This flexibility reflects the uncertainty inherent in creating a musical: scenes and songs must be tried out, rewritten and then tried again, and it can take years for all the disparate parts to come together into a cohesive whole. “It’s a long process, and frankly, it ought to be,” says Broadway composer and lyricist Andrew Lippa, whose musical Asphalt Beach premiered at AMTP in 2006.
“Unlike other forms of writing, a musical is only as good as the collaboration between the lyricist, the composer, the book writer, the choreographer, the director and the producer,” says theater professor and AMTP artistic director David Bell, who is also the director of Northwestern’s certificate program in music theater. “We allow these artists to gather and try the material on for size. Being in an academic environment, we are afforded the time to get the job done, and that is a rare and wonderful gift.”

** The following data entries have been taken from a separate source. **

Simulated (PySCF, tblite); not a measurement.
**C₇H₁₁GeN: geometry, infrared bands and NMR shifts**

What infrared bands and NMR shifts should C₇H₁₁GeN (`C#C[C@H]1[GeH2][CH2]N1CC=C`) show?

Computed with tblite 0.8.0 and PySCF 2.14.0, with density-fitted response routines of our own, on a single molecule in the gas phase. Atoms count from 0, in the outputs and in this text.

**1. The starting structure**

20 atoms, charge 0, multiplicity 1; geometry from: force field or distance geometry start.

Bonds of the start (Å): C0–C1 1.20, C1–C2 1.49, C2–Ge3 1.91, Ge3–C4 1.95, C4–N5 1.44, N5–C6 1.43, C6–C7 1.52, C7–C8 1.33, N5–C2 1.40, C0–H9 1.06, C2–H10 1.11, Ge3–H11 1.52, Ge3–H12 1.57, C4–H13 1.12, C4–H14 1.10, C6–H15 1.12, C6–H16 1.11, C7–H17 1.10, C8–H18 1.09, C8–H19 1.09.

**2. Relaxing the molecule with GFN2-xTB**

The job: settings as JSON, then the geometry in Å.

As an example of the creative exchanges that AMTP can provide, Bell cites a musical he plans to direct that is based on the book The Forty Rules of Love by Turkish author Elif Shafak, with music written by two Turkish pop stars. Weaving together the stories of 13th-century poet Rumi, the 13th-century Sufi mystic Shams of Tabriz and the modern American woman who discovers their work, the show explores issues of spirituality, religion and the nature of love. Bell traveled to Istanbul last fall, and AMTP provided the funding for the Turkish musicians to have a workshop residency at Northwestern this March. “We can do a lot by email and Skype, but we need to find every opportunity to be in the same room together,” says Bell.
“New musicals are never really done,” says Dehnert, who wrote the music, lyrics and book for AMTP’s most recent musical production, The Verona Project, which was staged last October (see “The Road to Verona,” <Link to sidebar>). “You can’t tell where a show is until you get that cross section of humanity in the room. Listening to what’s working, feeling the room out — there’s nothing that replaces that.”
Thanks to the strong reputation of Northwestern’s theater program, AMTP has been able to attract top professionals in the industry, including Michael Greif (C81), the Tony Award–nominated director of Grey Gardens, Next to Normal and the original production of Rent; Gary Griffin, who directed the Broadway production of The Color Purple; Neil Bartram and Brian Hill, who wrote The Story of My Life, which premiered on Broadway in 2009; and Hunter Bell, the Tony Award–nominated writer of [title of show], whose musical Found (co-written with Eli Bolin [C00]) will be workshopped by AMTP this May at Northwestern.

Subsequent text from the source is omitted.